This notebook was put together by [Jake Vanderplas](http://www.vanderplas.com) for UW's [Astro 599](http://www.astro.washington.edu/users/vanderplas/Astr599_2014/) course. Source and license info is on [GitHub](https://github.com/jakevdp/2014_fall_ASTR599/).



In [1]:

    
%run talktools.py

Advanced Data Structures

There are four types of collections in Python

(known as "Sequence objects")

list : a mutable ordered array of data
tuple : an immutable ordered array of data
dict : an unordered mapping from keys to values
set : an unordered collection of unique elements

The values in any of these collections can be arbitrary Python objects, and mixing content types is OK.

Note that strings are also sequence objects.

Tuples

Tuples are denoted with parentheses



In [2]:

    
t = (12, -1)
print(type(t))









    



<class 'tuple'>



In [3]:

    
print(isinstance(t,tuple))
print(len(t))









    



True
2

Can mix types in a tuple



In [4]:

    
t = (12, "monty", True, -1.23e6)
print(t[1])









    



monty

Indexing works the same way as for strings:



In [5]:

    
print(t[-1])



In [6]:

    
t[-2:]  # get the last two elements, return as a tuple









    Out[6]:





(True, -1230000.0)



In [7]:

    
x = (True) ; print(type(x))
x = (True,) ; print(type(x))









    



<class 'bool'>
<class 'tuple'>



In [8]:

    
x = ()
type(x), len(x)









    Out[8]:





(tuple, 0)



In [9]:

    
x = (,)









    



  File "<ipython-input-9-bd05d59e2976>", line 1
    x = (,)
         ^
SyntaxError: invalid syntax

single-element tuples look like (element,)

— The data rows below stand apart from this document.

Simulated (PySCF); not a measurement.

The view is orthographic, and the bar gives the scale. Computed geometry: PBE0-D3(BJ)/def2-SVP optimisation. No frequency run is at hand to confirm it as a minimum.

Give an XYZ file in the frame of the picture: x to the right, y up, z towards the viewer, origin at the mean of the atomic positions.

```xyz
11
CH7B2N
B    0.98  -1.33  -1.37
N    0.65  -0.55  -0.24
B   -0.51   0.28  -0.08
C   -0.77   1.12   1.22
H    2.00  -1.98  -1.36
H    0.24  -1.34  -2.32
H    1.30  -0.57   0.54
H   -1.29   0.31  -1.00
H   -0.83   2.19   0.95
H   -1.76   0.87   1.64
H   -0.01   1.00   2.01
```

tuples cannot be modified. but you can create new one with concatenation



In [10]:

    
t[2] = False









    



---------------------------------------------------------------------------
TypeError                                 Traceback (most recent call last)
<ipython-input-10-9365ccccf007> in <module>()
----> 1 t[2] = False

TypeError: 'tuple' object does not support item assignment



In [11]:

    
t[0:2], False, t[3:]









    Out[11]:





((12, 'monty'), False, (-1230000.0,))



In [12]:

    
## the above is
## not what we wanted... need to concatenate
t[0:2] + False + t[3:]









    



---------------------------------------------------------------------------
TypeError                                 Traceback (most recent call last)
<ipython-input-12-aaeb0198f3bf> in <module>()
      1 ## the above is
      2 ## not what we wanted... need to concatenate
----> 3 t[0:2] + False + t[3:]

TypeError: can only concatenate tuple (not "bool") to tuple



In [13]:

    
y = t[0:2] + (False,) + t[3:]
y









    Out[13]:





(12, 'monty', False, -1230000.0)



In [14]:

    
t * 2









    Out[14]:





(12, 'monty', True, -1230000.0, 12, 'monty', True, -1230000.0)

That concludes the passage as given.